PENHOLD – It was a great day for Skateboard Day in Penhold.
Members and volunteers with the Penhold Optimist Skatepark Committee held a fundraiser at Penhold Crossing Secondary School on June 1.
The free event included a skateboard, bike and scooter-a-thon, skateboarding demonstrations, lessons and a barbecue.
All money raised is going to the Penhold Optimist Skatepark project.
"We asked kids at the schools to get sponsors to challenge them on how many times they can go around the bus loop," said Brenda Mahoney, skatepark chair. "We do want to have our skatepark completed in the next few years.”
Joining the committee on June 1 was Industry Skate and Snow from Red Deer and the Central Alberta Skateboard Association (CASA), who were on hand providing demonstrations and safety tips on skateboarding.
"They will be teaching kids how to ride a skateboard, what the benefits are and how great it is," said Mahoney, noting kids and families were out from Penhold, Red Deer, Innisfail and surrounding communities. "They want to come and have a great time, help us and support us to get this skatepark done."
Mahoney noted the progress on Penhold's skatepark is slow but steady.
"It's just (raising) the money so that we can apply for the matching grants. We're over a third of the way there," she said, noting the target of $300,000.
Tyson Shewchuk, 20, of Penhold is an avid skateboarder who was out supporting the fundraiser. He is looking forward to Penhold getting its own skatepark one day soon.
"I definitely think it's a good place (for kids) to get together," said Shewchuk. "Skateboarding has taught me a lot of discipline and commitment, so having a skatepark here would be (great for kids) to go and learn new things.
"It would be a really good thing for the community," he added.

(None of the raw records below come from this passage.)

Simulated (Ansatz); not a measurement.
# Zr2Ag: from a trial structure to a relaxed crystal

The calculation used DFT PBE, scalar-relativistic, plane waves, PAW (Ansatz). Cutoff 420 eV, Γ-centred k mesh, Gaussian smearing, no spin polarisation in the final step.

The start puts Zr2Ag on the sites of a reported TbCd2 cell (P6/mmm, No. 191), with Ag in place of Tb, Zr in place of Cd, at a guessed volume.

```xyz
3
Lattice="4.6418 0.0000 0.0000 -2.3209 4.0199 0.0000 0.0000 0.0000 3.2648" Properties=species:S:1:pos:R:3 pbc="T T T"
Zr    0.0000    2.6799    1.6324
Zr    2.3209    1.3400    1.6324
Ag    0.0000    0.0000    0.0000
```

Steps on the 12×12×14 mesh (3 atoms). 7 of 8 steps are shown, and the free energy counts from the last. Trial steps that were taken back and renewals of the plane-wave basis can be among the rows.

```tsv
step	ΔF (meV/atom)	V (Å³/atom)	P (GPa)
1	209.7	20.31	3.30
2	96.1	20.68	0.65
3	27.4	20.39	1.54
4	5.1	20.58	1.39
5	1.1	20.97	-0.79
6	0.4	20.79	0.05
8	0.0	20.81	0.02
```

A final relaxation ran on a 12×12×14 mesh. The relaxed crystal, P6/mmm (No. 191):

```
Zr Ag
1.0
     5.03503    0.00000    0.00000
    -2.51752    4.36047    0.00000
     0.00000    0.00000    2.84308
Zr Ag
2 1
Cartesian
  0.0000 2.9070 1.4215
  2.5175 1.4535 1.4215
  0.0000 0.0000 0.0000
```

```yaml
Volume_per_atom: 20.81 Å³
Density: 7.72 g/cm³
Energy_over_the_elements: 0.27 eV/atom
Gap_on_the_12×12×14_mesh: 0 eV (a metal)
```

Paul Peters, with CASA, said the organization began about three years ago and advocates for more opportunities for kids to skateboard and provides programming at schools and in the community.
"It would be nice to see a skateboard park for those kids that maybe don't play hockey or organized sports or can't afford them," said Peters. "It's nice for the kids at the schools to have something to do too. It's a really accessible sport."